Biblical meekness or gentleness can be likened to a forest stream as it winds its way down a mountain in the wilderness. The power of the water is steady and unyielding, yet it doesn’t flow in a straight line from the top of the mountain to the lake into which it empties itself. It flows over and around rocks and obstacles as it makes its journey, softening the edges of hard rock and scooping bits of soil and pebbles in its path and carrying them away. Over time, its effects become more prominent as the channel for the stream becomes deeper and more defined. While, from one perspective, the water can be thought of as yielding to the hard rocks along the way, it is actually molding, shaping, and moving the mountain as it flows over and around the rocks and pebbles in its path,

This is the concept of biblical meekness or gentleness: strength under control, flexible but unyielding, having a powerful purpose but adapting to its environment while accomplishing its ends.

As believers express this integrity of gentleness in expressing God’s powerful purpose ar0und them, anything is possible. This is the type of power that truly inherits the earth.

Lighting the way for others

You are the light of the world. A city set on a hill cannot be hidden. Nor do people light a lamp and put it under a basket, but on a stand, and it gives light to all in the house. In the same way, let your light shine before others, so that they may see your good works and give glory to your Father who is in heaven.

Matthew 5:14-16

Be shining: let your good practices be seen by all. Magnify God.

The life of a believer is a life that is all about others. It’s not just about receiving light for your own path, but about lighting the way for those around you. As that light is received, they can recognize and honor God for who he is.

We don’t have the luxury of receiving wisdom from God simply for our own benefit and use. That does not align with our integrity. Integrity is not only about doing the right thing, but doing the right thing in the sight of, and for, others. In fact, integrity doesn’t exist until it can be demonstrated to someone else, whether it be God or your neighbor.

The reality is that the truth of God can’t be contained. As you act with integrity based on the wisdom you have received, your good works make a difference in the lives around you. Those acts of integrity then act as a light for others who see the consistency of your beliefs and your actions. When that happens, God is magnified, that is, brought closer in reality to them.

Put your lamp on the lampstand where it belongs. Together, our collective lights become a city of righteousness that magnifies and broadcasts a beacon of God’s truths to our world, and a generation of those living in the darkness can be drawn to him.

Blinded by hypocrisy

“Why do you see the speck that is in your brother’s eye, but do not notice the log that is in your own eye? Or how can you say to your brother, ‘Let me take the speck out of your eye,’ when there is the log in your own eye? You hypocrite, first take the log out of your own eye, and then you will see clearly to take the speck out of your brother’s eye.”

Matthew 7:3-5

Don’t be hypocritical.

Hypocrisy is readily understood by all people. Hypocritical actions are the basis of lost trust, strained work relations, and broken friendships. Hypocrisy undermines the integrity of those who exemplify it.
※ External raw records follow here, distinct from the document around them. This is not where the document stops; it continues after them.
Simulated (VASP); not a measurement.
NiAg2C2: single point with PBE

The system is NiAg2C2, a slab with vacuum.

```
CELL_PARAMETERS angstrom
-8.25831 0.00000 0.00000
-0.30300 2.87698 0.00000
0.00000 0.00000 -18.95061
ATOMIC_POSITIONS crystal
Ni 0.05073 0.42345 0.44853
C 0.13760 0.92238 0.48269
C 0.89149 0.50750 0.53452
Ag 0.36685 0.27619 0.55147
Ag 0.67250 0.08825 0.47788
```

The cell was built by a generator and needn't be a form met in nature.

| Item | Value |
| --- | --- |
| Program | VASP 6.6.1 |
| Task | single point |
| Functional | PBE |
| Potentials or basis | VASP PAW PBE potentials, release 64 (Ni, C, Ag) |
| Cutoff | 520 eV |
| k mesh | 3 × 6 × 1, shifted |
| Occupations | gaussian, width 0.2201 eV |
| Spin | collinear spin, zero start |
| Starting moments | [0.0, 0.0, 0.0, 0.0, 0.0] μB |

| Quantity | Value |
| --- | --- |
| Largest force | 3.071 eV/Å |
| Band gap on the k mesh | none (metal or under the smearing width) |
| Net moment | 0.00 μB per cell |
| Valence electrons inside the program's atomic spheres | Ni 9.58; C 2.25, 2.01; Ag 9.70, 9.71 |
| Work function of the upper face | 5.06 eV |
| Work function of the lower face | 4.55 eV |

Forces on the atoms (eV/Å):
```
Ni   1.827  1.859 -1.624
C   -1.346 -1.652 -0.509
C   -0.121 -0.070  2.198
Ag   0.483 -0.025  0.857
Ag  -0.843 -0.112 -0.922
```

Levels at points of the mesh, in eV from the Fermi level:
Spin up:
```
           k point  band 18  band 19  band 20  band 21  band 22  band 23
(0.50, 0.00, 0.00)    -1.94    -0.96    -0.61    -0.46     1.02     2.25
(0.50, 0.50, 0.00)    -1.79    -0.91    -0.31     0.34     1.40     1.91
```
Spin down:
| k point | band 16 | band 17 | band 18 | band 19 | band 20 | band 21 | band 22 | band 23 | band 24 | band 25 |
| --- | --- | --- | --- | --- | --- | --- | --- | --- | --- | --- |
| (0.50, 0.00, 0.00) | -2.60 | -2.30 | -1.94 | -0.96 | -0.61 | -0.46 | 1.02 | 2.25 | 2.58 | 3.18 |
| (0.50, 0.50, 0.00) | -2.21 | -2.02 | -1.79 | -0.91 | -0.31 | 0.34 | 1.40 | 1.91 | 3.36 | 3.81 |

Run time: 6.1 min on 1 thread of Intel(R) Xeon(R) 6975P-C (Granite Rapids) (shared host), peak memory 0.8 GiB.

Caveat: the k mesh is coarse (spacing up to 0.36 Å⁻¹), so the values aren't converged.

Within each individual there must be a deep desire for fairness and justice, otherwise hypocrisy would be meaningless. Recognizing hypocritical actions demonstrates how all people, regardless of religious beliefs, have the ability to discern a measure of rightness or equity.

When someone doesn’t hold themselves to the same standards they expect of others, they reveal a moral deficiency that invalidates their position. They can become blinded to the true state of any given situation, and then remain unable to be an effective help those around them.

This is why it is critical that we as believers maintain a consistent worldview in all matters of any moral depth. Our ability to maintain our integrity reflects on the One whom we represent, and the kingdom he is establishing. When our integrity is intact, we then have the clarity of vision to keep our own way pure, and also to provide that exemplary guidance as a light to others.

Integrity and Righteousness

Core of the Bible Podcast Episode 3

Integrity is more than just doing the right thing when no one is around – it’s about doing the right thing from the heart in all situations. Uriah the Hittite exemplifies this aspect of integrity.

Episode Notes

“For I say to you that unless your righteousness surpasses [that] of the scribes and Pharisees, you will not enter the kingdom of heaven.” – Matthew 5:20

This principle is summed up by its paraphrase: “Demonstrate virtue and purity that exceeds those who are merely following external commands.”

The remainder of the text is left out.